The CDK Construct Library for AWS::KinesisFirehose
Project description
Amazon Kinesis Data Firehose Construct Library
---All classes with the
Cfn
prefix in this module (CFN Resources) are always stable and safe to use.
The APIs of higher level constructs in this module are experimental and under active development. They are subject to non-backward compatible changes or removal in any future version. These are not subject to the Semantic Versioning model and breaking changes will be announced in the release notes. This means that while you may use them, you may need to update your source code when upgrading to a newer version of this package.

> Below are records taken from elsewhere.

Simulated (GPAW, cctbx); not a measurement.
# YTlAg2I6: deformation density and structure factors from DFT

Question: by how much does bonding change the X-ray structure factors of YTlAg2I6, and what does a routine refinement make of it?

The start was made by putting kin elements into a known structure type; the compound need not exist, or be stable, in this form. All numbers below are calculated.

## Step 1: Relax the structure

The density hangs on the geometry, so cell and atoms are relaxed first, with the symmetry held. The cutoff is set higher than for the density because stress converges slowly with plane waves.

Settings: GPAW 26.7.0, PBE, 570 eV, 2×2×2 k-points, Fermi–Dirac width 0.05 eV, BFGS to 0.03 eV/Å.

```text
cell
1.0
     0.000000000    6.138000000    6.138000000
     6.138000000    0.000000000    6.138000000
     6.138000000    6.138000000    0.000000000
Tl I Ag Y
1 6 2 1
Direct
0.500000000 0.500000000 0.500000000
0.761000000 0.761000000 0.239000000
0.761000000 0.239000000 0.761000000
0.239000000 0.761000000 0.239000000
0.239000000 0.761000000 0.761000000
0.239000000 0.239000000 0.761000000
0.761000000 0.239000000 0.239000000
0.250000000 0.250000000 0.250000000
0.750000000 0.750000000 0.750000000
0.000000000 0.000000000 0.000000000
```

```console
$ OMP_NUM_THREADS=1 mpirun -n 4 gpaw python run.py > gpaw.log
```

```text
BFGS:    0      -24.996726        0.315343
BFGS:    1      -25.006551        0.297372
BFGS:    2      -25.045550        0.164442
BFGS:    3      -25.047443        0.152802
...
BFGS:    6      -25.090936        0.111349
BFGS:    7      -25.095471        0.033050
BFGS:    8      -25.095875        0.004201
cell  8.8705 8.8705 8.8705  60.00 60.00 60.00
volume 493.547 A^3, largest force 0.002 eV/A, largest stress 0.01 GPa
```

Amazon Kinesis Data Firehose is a service for fully-managed delivery of real-time streaming data to storage services such as Amazon S3, Amazon Redshift, Amazon Elasticsearch, Splunk, or any custom HTTP endpoint or third-party services such as Datadog, Dynatrace, LogicMonitor, MongoDB, New Relic, and Sumo Logic.
Kinesis Data Firehose delivery streams are distinguished from Kinesis data streams in their models of consumtpion. Whereas consumers read from a data stream by actively pulling data from the stream, a delivery stream pushes data to its destination on a regular cadence. This means that data streams are intended to have consumers that do on-demand processing, like AWS Lambda or Amazon EC2. On the other hand, delivery streams are intended to have destinations that are sources for offline processing and analytics, such as Amazon S3 and Amazon Redshift.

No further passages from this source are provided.